In the age of robotics, your teams will be creating software with no blueprint to bounce off. You must come up with design patterns that have never before existed, and the features these robots require are complex. Users will require dashboards that display everything from robot navigation, robot health, to data visualization - with the scale to support thousands of robots.
A UX-led approach to building software is critical. If you’re selling a state-of-the-art cleaning robot for example, packaging it with a software platform that is UX-led enhances the product experience. You can have the best hardware in the world but will miss out to someone who has better overall user experience for both hardware and software.
According to a McKinsey report, “Design flourishes best in environments that encourage learning, testing, and iterating with users— practices that boost the odds of creating breakthrough products and services while simultaneously reducing the risk of big, costly misses.” The same report stated almost 60 percent of surveyed companies used prototypes only for internal product testing late in the development phase - missing out on the success experienced by those that share early prototypes with outsiders.
In speaking to the experts, here are 7 top tips for adopting a UX-led approach to robotics.

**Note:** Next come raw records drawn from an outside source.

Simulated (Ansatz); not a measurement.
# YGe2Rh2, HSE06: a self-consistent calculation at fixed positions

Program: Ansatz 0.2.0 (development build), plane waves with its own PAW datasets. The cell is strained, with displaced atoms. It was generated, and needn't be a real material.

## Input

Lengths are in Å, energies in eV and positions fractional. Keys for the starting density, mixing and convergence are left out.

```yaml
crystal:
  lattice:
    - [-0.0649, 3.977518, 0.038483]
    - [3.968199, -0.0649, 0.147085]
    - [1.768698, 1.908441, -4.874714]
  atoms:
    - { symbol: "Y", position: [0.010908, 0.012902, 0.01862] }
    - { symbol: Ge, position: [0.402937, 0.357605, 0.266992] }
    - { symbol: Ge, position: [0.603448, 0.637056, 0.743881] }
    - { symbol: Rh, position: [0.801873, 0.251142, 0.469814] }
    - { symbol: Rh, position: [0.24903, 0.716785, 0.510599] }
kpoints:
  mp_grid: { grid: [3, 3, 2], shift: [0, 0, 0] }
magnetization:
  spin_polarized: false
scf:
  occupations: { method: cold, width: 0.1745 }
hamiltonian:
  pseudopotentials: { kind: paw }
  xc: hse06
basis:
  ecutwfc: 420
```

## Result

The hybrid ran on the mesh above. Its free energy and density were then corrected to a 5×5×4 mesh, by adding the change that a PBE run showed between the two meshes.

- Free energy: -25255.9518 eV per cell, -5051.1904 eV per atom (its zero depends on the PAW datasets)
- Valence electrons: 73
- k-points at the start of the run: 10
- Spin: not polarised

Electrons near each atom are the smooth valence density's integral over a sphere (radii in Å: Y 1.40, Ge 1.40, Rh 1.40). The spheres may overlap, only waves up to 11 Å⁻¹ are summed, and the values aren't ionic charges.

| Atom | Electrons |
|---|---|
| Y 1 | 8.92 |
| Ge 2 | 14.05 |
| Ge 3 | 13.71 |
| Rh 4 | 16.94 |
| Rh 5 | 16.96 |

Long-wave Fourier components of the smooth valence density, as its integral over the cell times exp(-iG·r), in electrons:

A design-driven robotics team will have deep dived into the industry to thoroughly understand what the problems specific to that industry are, and what they are likely to be in future. For example, they might be designing UX that is capable of scaling their solution from a few robots now, to 10,000 robots later as the industry evolves. A software company that understands the industry they are designing for firsthand will have the competitive edge, and will be producing software far from generic.
Build a roadmap that your customer's are aligned with (rather than heading in a different direction). This will ensure your product will evolve with the industry and customer, and keep offering new features users actually need.
If the customer is kept close and involved from your initial design concept and iterating right through to developing and deployment, the product’s UX will deliver exactly what the user needs. For example, the founders of design platform Figma (launched in 2015), shadowed designers to realize their pain. Figma gave the incumbent software Sketch and Adobe XD a run for their money because it was big on real time collaboration - something designers had long been asking for (and was already mainstream with the likes of Google Docs).
You might offer codesign workshops around a customer’s use case. For example, this session might include persona development - gauging technical ability of users, what they’re trying to achieve, what would help them and what would make their lives easier. You’ll use these insights and others for coming up with tailored solutions, building features and interfaces, and - critically - seek feedback for design iterations.
The execution of a feature matters as much as the feature itself: for example, two platforms may both offer a teleoperation feature, but one might involve a tortuous process to set up the robot and requires an engineer to use the platform; while a platform that is UX-led, lets a non-technical user get the robot up and running stress-free.
Build a simple, intuitive user interface - using established design principles and practices. If the user interface feels familiar and consistent across a platform (elements like icons, colours, buttons, responsiveness etc.), it will guide the user through using the product without them having to think too much.
In building software, exposing APIs and providing SDKs makes it fast and easy for users to integrate with your product. Design and develop a product that is loved.